Badwater 135: Back into the Furnace

On 4th July 2023, I found myself back on the start line of the “world’s toughest footrace” for the second year running. This race is Badwater 135 and it takes place in Death Valley every July. It is a 135-mile ultra-marathon that starts in Badwater basin, 282ft below sea level, crosses two mountain ranges, and finishes at 8300ft, halfway up a third, Mount Whitney, the highest mountain in the contiguous United States. Temperatures could be as high as 53ºC/ 125ºF and wouldn’t drop below 40ºC/ 104ºF. Running this epic race once in 2022 should have been enough but I wanted more. The aim of the 2022 race was just to finish, alive. I knew there were areas I could improve in my performance for the race in 2023 and finish in a slightly faster time, plus I had just fallen in love with the whole Badwater experience. It was a complete honour to have been invited to run Badwater 135 again, only 100 ultra runners are selected each year from all over the world, and in the months leading up to Badwater I had put my heart and soul into training which included a month of heat acclimatisation. I did this by going out running at the hottest part of the day wearing winter survival clothes, having daily saunas, running on my treadmill whilst having two electric fan heaters blowing at me and seven sessions in the Heat Chamber at Chichester University where I ran on a treadmill for an hour in a room heated up to 40º while my internal core temperature was monitored with the aim of elevating my core temperature and improving my tolerance to exercising in the heat. 

There are three starts for the race and I was on the 9pm start which is the middle start. All runners have to get to mile 50.9 by 10am so I had an hour less time than the first wave of starters. I broke the race down into sections as looking at running 135 miles in one go was too daunting, even though I have run it before and other long races but psychologically this works best for me. I had a support crew of two looking after me, my husband Matthew who was my crew chief, and ultra running friend, Brian. Every runner has to have a support crew of two to four people who basically leapfrog them along the course, stopping every one to two miles and their job is to cool the runner down by way of water spray, ice bandanas, cold towels, replacing cold water and drinks and also feeding the runner! Matthew and Brian were a brilliant team.

The race went really well. Apart from going off too fast initially and my heart rate going too high, once that had all settled down I felt really strong for the first half of the race. I reached the 50.9 mile mark with over two hours to spare so that was a great boost. I was however struggling with my nutrition and was sick several times. I couldn’t eat anything apart from ginger cake and watermelon! The hottest part of the course was Panamint Valley, from approximately mile 68-73 was like a furnace. It was at least 46ºC/ 114ºF for the whole time we were on the valley floor. We had a 40-minute stop for some real food and some blister management at Panamint Springs Resort, mile 73 which is one of the four areas of civilisation in Death Valley National Park. The others are Furnace Creek (Mile 17), Stovepipe Wells (mile 42) and Lone Pine (mile 122). Furnace Creek, Stovepipe Wells and Panamint Springs all have a gas station and a shop/ restaurant and Lone Pine is a cool little town with a few motels, restaurants and supermarket, usually full of climbers.
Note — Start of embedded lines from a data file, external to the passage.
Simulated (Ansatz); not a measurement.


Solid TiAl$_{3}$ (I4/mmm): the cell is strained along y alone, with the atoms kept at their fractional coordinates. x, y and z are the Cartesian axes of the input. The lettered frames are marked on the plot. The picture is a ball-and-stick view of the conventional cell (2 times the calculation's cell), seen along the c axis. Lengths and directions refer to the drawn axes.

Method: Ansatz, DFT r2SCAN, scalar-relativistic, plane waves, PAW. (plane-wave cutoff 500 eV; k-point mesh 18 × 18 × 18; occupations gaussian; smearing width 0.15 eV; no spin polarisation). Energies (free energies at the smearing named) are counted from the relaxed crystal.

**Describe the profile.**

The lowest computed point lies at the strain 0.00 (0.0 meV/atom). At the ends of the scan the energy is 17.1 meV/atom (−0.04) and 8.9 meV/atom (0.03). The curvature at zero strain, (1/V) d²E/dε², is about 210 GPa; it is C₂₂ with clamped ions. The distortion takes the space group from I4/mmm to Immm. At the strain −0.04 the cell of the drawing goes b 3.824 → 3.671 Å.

After Panamint Springs it was a brutal 12-mile climb up to Father Crowley in which the temperatures did not drop. Brian had been running with me since Panamint Valley and actually ran 60 miles with me, he was incredible. A lot of that time he was spraying down with water. Once the second night came I started to feel really tired and got to the point where I was almost sleepwalking. I had started hallucinating too and the caffeine tablets weren’t working so I attempted a 10-minute sleep on the side of the road which definitely made a difference. During the night we saw three rattlesnakes, they were definitely there (it wasn't hallucinations!) Once daylight came I felt so much better and soon I had made it 122 miles to Lone Pine. From there it was 13 miles up Mount Whitney to Mt Whitney Portal, an 8000ft climb. This really was savage. I was four hours ahead of my 2022 time. Matthew hiked seven miles up the first part of this climb with me and it was really lovely having him share some of this journey out on the road rather than behind the wheel of the car. It was hot and we were tired but we just kept powering forward. 

I crossed the finish line with Matthew and Brian holding the Union Jack behind me. My Badwater 135 2023 finish time was 36 hours 44 minutes. I smashed my 2022 time by 4 hours 8 minutes. I was in dreamland. I was 12th girl (20th in 2022) and 34th overall (55th overall in 2022). The welcome I received from the Badwater support crew and RD, Chris Kostman was incredible. I felt like a hero. 

There have only been two British women to have finished Badwater 135 twice, myself and the legendary ultra-athlete Mimi Anderson. I want to be the only British woman to have finished this race three times consecutively. 2024 goal! 

On 5th August I ran a 100-mile ultra marathon called the North Downs Way 100, the conditions couldn’t have been more different. It rained for 20 hours of the 26 hours it took me to finish the race. That was my 150th marathon/ultra. Next up on 30th September, I’m running a 153-mile ultramarathon in Greece called Spartathlon which starts in Athens and finishes at the statue of Leonidas in Sparta and I’m running as part of the British Spartathlon Team, another great honour. 

I feel I’ve come a long way since being in the Brentwood School Cross Country Team and running the 1500 and 800m in athletics back when I was a pupil from 1988-1995!